Monday, July 14, 2008

Essay: Scale Railroading (Part 1: Space)

If you spend much time around railroad modelers, they tend to talk a lot about scale, and particularly in reference to speed.

Being a physicist, I've put some thought into scaling things, and don't agree with the reasoning for how to derive scale speed. But that is for Part 2: Time.

In this part, I want to cover some basics about pure spacial scaling, and how standard layouts and the real world already agree very poorly.

Length is very important. But how big is a model layout in the realworld? How long would a real North American train be in a scaled layout?

Prototypicality

Train Length

Let's answer the latter question first. In North America, trains are often 100+ cars long, resulting in lengths of around a mile long. Given the most favored modeling scale, HO, which has a 1:87.1 scale factor, 1 mile is a hair under 61 feet long!

This means that a scale model railroad of North American trains needs 60 feet just for a single train!

To put this in perspective, an 8'x4' layout, which is fairly common to find in spare bedrooms, only gives about 20' on an oval track around the edge, which is only about 1/3rd of a mile!

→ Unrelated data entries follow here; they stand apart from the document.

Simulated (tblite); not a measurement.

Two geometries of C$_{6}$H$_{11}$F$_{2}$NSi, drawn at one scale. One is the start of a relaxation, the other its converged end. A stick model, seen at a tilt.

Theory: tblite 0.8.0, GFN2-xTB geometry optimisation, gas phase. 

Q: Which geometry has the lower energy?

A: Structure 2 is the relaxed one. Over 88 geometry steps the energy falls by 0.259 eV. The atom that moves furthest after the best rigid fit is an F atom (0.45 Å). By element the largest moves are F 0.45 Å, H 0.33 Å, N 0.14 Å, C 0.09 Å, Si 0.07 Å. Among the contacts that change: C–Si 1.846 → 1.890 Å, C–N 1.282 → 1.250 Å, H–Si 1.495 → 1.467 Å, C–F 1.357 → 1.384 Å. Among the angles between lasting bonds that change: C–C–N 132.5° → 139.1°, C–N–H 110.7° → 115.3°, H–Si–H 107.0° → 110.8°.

So how does this scale relate to the real world?

The Shopping Mall

Doing even a small real life layout would take a space about the size of a shopping mall. Indeed, let's look at a mall of about average mid-sized town length. Spokane Valley, WA, and Santa Rosa, CA, each serve communities of around 1/4 million, and each have a mall that supports three department stores, and are of a length-wise construction. In each case, if you ran an HO scale layout from the far end of one department store, through the main corridor of shops, and to the far end of the opposite department store, you'd have about 1400ft in which to model. Translate this to miles, and you get very nearly only 24 scale miles of layout! This is smaller than many steam excursion branch railway lines!

Trees Are How Tall?

While this puts a lot into perspective, I do find the most interesting case--and the one that will actually surprise a lot of modellers--to not be a geographic distance, but instead the scale modeling of an evergreen tree.

The Northern California coast is filled with dense redwood forests which were, and still are, logged of their trees. These trees, the tallest in the world, can grow over 300 feet tall and become over 26 feet in diameter, and in the time in which it was logged, it was common to find trees 200 feet tall and 18 feet in diameter.

Thus, if you were modeling a logging railroad, you'd need redwood trees that are nearly 3.5 feet tall whose trunks are made from dowels about 2.5" in diameter! I dare you to build a layout with trees that large and not have all your friends call it absurd.

So how big are those 6" tall model evergreens you probably have on your layout? A measly 44 feet, which is about 1/5 the maximum height of a Pacific Coast Ponderosa Pine tree!

Curves

Lengths are all fine and dandy, but something that modelers tend to pay less attention to is how tight those curves really are. This is compounded by the fact that track manufacturers tend to sell pre-molded curve pieces that are sizes like 15", 18" and 24".

But Just How tight are those curves? To answer that, we must first learn how curves are measured.

Surveying Curves

Railroads survey their curves by using what is called the "degree" of the curve. According to an excellent article by Robers S. McGonigal in TRAINS Magazine, this is done by measuring the change in heading of a piece of curved track that is 100ft in length. Expressed mathematically, one can find that the radius of a curve in feet can be found by dividing 5729 by the degree of a curve.

Furthermore, the article goes on to explain that for a typical mainline, curves are limited to only 1-2 degrees, but that mountainous territory dictates curves of around 5-10 degrees. Furthermore, the limit for a four-axle diesel with rolling stock is about 20 degrees and the locomotive by itself can handle curves up to about 40 degrees.

Scaling Curves Down

So how do these real world curves relate to an HO scale model?

As modelers tend to like the beauty of mountainous scenery, let's start with those 5-10 degree curves. In the real world, these correspond to a curve radius of about 570-1150 feet. Scaled down, these correspond to a relatively giant 79"-158" curve radii!

But if those curves are so tight, how tight are those model curves that the track manufacturers make?

As it turns out, the standard 18" curve is already nearly a 44 degree, 130 scale foot curve, which is already in excess of the maximum for a four-axle engine with out any rolling stock!

So what are the limits? For a 20 degree curve (287ft radius), you do not want to have smaller than a 39.5" curve radius, and for a 40 degree curve (144ft radius), you do not want to have smaller than a 20" curve radius

Indeed, as a rule of thumb, an HO scale modeler can divide 800" by the degree of curve you wish to obtain, and you will obtain a pretty good estimate of the necessary curve radius you need for your model. Equivalently, you can divide 800" by the radius of a curve on your layout and get a fairly good estimate of the curve degree.

Of course, in real life, if you plan on having speed, you'll want to model those curve radiuses of only 1-2 degrees, which correspond to around 1/2-1 mile. But most people don't have the room to construct a prototpyical curve in their layout, as a 30'-60' curve radius is bigger than pretty much any layout.